The placing of the rāhui was a moving ceremony, Simon Wilde said. He was overwhelmed that the popular crossing was closed for three days out of respect.
Rāhui, restrictions on an area or activity, are placed by iwi with connections to the place. They are a matter of cultural respect and visitors are asked to observe them, Norgate said.
They have been relatively common in Tongariro National Park.
Rāhui were placed on the crossing in November 2018 and October 2019, in similar circumstances, she said.
There were also rāhui during the eruption of the Te Maari craters - from October 2012 until November 2015. The Old Coach Rd was closed by a rāhui in May 2019, and the Ruapehu Crater area was closed in October 2017 and September 2018.
People visiting or intending to visit the park are told about rāhui by Conservation Department staff at visitor centres, or by tour operators.
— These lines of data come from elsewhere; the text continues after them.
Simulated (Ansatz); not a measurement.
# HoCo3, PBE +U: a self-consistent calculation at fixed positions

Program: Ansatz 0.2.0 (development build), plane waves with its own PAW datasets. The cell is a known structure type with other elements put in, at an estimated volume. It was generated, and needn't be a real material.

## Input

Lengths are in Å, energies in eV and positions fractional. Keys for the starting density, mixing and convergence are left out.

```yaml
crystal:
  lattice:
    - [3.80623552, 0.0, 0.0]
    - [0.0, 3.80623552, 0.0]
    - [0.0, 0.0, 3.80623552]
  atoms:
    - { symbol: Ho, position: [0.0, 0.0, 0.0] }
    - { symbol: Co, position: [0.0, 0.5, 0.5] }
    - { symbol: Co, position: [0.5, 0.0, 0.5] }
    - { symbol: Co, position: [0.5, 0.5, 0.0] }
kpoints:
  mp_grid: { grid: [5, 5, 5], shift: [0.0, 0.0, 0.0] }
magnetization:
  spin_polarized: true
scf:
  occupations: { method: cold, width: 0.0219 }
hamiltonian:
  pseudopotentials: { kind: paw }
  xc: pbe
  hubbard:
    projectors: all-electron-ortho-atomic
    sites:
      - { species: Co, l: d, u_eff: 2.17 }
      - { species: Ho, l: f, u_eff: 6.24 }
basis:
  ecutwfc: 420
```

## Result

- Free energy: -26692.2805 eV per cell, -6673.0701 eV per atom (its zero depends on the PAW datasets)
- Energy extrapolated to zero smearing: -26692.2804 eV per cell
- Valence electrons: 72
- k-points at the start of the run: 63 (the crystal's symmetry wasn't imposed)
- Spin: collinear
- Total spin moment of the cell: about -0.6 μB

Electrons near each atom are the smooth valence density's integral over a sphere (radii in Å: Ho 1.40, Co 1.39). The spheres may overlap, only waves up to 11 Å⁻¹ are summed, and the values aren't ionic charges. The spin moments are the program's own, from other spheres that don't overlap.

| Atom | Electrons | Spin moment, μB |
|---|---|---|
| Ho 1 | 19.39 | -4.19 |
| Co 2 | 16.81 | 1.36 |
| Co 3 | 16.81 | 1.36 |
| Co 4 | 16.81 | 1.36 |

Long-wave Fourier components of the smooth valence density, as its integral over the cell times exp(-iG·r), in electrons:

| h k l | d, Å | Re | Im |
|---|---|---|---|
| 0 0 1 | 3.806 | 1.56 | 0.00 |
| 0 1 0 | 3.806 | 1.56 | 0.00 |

Closing the Tongariro Alpine Crossing affects trampers on the Northern Circuit, a New Zealand Great Walk that takes three or four days. The circuit includes part of a day on the crossing.
People already walking the circuit were told of the rāhui by hut wardens, and offered alternatives. People who had booked the circuit but not yet started it were offered refunds.
"Some got refunds, most were happy to do an alternative, all were accommodating and respectful," Norgate said.